I am just starting to learn about MUXes and how they work. I've been understanding everything up to this point. The problem says: Implement a full adder using two 8-to-1 MUXes. Connect X, Y, and Cin to the control inputs of the MUXes and connect 1 or 0 to each data input. This is what I came up with for a drawing. When I look at it though, it seems to me that it is more of a Half-Adder rather than a full since it only has 2 "inputs" I guess you would call it instead of 3 like a full adder would have. Can I get help on what I have done so far? http://img340.imageshack.us/my.php?image=8to1muxfulladdercircuitqp0.jpg If the image doesn't show up.
If all the inputs are the same then the output will be the same as the inputs. (If we are just talking about 1 multiplexer.) So if all the inputs are 1, the only possible outcome for the output is 1 (and vice versa for 0). Maybe I don't understand how that helps me solve the problem. I just assigned 0's or 1's to each input not in any specific order. Granted if I'm wrong on that part please tell me. Mainly I was just wondering if I made a circuit that was a full adder.
Think of the truth table for the combination of bits. Arrange the MUX inputs so the output is in agreement with the addition of X + Y.
Well... This is what I'm getting. Lets say that X = 0, Y = 0, Cin = 1 We would get Input 1 and Input 9. They are both assigned 1's. With the circuit it has an XOR gate and AND gate. Since both are 1's, they cannot be added together to make a Sum because the XOR is meant to make the Sum a 0 or 1, not 10. So we would have the carry out which is an AND gate which means it will only carry out with both of the inputs being 1. Thus we have Sum = 0, Carry out = 1. Did I miss anything?
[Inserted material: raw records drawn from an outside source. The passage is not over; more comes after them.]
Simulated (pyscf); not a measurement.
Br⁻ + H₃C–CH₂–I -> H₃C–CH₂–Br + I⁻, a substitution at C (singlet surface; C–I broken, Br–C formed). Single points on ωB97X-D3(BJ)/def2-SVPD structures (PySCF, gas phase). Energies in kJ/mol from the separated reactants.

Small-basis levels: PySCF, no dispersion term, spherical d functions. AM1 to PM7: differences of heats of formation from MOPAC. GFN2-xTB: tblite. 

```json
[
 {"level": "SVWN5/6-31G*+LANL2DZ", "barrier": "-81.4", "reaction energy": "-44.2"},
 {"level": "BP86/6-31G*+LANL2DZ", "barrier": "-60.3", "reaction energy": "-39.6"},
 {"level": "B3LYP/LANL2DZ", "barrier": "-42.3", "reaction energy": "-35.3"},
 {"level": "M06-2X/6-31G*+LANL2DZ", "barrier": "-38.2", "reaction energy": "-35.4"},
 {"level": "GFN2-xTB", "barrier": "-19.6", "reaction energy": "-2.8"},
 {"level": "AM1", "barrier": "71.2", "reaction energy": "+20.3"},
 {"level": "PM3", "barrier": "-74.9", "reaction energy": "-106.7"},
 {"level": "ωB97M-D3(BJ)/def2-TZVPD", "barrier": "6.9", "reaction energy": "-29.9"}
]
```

Arrange the truth table for X and Y as the bits added, and Carry and Sum as the outputs. Perhaps one MUX outputs only the sum and the other the carry. Arrange for X and Y to select inputs such that the outputs agree with the truth table.
X Y Ci S Co Now if you implemented the 0's and 1's I previously assigned they would replace the Inputs. 0 0 0 I0 I8 0 0 1 I1 I9 0 1 0 I2 I10 0 1 1 I3 I11 1 0 0 I4 I12 1 0 1 I5 I13 1 1 0 I6 I14 1 1 1 I7 I15 Is this what you were getting at? So instead of them actually going together, and having my two gates, 1 is instead already the sum and the other is already the carry out, and just depending on what X, Y and Ci will determine this. Here's a new drawing if what I think you are getting at. http://img183.imageshack.us/my.php?image=8to1muxfulladdercircuitaw1.jpg But this would mean that the two MUXes are actually making the full adder... I don't understand that part, if this is true. Could you help me out?
I think if you use a different format for the truth table, it will be more illuminating. X Y Ci S Co 0 0 0 0 0 1 0 0 1 0 Etc. Notice that the sum comes out of one MUX, while the Carry out comes out of the other (why else would you need 2 multiplexers for the function?). Notice that X, Y and Carry in are the select bits. They are common to both MUX's. Each MUX output should be what is predicted by the truth table.